We can't always make memories. We put a lot of effort, money and hope into creating the perfect wedding, graduation, birthday party, but often it's the unscripted events that stay in your mind. That single moment when you know that this one will stay with you for the rest of your life.
I'd been playing around with the idea for this post for a while before I realised that it was directly connected to another idea that I'd had for a book -- it's only the merest glimmer at present, but the story is going to hinge on six particular memories that have shaped the hero's life. At present, I have only vague thoughts about three of them, but until I get all six together the story is never going to see the light of day. I didn't expect that making someone else's memories could be as hard as hanging on to your own.

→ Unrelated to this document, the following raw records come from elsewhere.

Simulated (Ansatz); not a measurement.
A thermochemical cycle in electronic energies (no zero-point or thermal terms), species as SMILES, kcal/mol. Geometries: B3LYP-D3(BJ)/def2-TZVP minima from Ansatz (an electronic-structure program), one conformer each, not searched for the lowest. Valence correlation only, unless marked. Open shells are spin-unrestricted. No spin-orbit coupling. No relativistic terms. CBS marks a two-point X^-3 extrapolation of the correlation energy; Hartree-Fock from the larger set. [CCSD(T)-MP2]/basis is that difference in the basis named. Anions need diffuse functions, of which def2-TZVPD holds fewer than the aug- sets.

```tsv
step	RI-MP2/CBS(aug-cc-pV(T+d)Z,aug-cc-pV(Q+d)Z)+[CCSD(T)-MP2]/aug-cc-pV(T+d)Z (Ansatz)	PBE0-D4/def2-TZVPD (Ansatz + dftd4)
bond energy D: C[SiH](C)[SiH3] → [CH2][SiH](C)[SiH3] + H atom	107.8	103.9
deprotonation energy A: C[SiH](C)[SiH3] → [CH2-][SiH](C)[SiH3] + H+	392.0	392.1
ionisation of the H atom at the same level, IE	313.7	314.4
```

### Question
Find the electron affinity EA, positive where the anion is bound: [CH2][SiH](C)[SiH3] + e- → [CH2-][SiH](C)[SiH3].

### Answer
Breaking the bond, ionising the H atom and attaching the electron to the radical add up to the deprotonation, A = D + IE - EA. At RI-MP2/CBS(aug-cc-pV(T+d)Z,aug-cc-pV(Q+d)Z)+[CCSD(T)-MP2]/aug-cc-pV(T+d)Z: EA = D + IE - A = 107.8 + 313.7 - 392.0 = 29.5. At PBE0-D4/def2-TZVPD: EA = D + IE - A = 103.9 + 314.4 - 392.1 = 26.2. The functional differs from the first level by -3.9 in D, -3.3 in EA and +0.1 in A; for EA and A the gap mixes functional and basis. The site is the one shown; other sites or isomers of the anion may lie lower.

Research is valuable for a writer. There are many stories of authors who have given realistic accounts of places they have never visited, and historical writers must always be working a little in the dark, as we can never quite know whether we have the historical 'feel' right. As a writer and a reader though, I find the things I remember, and put into my writing, the most rewarding. To create an atmosphere from somewhere I have visited, with just a quick reference, or to read in a book about a place or an event I remember adds to the experience. Writers of fantasy have a hard time with that one - the trick there is to create the world so everyone feels as if they have been there.
Hanging on to your memories for future reference? That's where the note book that every writer is supposed to carry, to jot down thoughts and impressions, comes into it's own. Provided you remember to take it with you, of course!